In a couple of shows I did they were in the format of an installation. In terms of presentation they’re
always kind of … they have a format. And the format is that they always have a lot of information that
I try to categorize. That’s the formality and the way of how I present things. So to speak, the pieces
were very much research-based work, in that they gather a lot of data and then I represent this data
in a way that I could make sense of it. In the format of putting things in a cabinet, or putting on a
wall, or in a video. So, they are all having the same kind of pattern. And I think a lot of my work is
very much research-based. They have complex data and then I generate it into a work that I present
‒ where I present my analysis of all this data that I have been collecting.

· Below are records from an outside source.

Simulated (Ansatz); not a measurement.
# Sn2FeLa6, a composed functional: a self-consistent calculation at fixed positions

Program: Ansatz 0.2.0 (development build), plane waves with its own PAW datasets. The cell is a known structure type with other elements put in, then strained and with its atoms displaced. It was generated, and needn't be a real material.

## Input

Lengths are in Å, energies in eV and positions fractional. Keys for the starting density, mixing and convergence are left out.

I think when I was in Chicago, we had a group called „Nipporn“ instead of „Nippon“ which was kind
of a sex activist group which were all artists. We had parties that are art-engaging, we are making art
but also having parties, sex-related. So, a lot of audience were very much this kind of controversial,
cutting-edge people. I think it really shifts from time to time. When the work was censored, it started
to radically change: the audience was different.
Originally, it was a kind of school context but it goes to, expanded to different audiences, different
interests of the piece. I think after going back to Hong Kong it is a completely different interest by
people. I don’t think in Hong Kong the art scene is particularly interested in works about sex.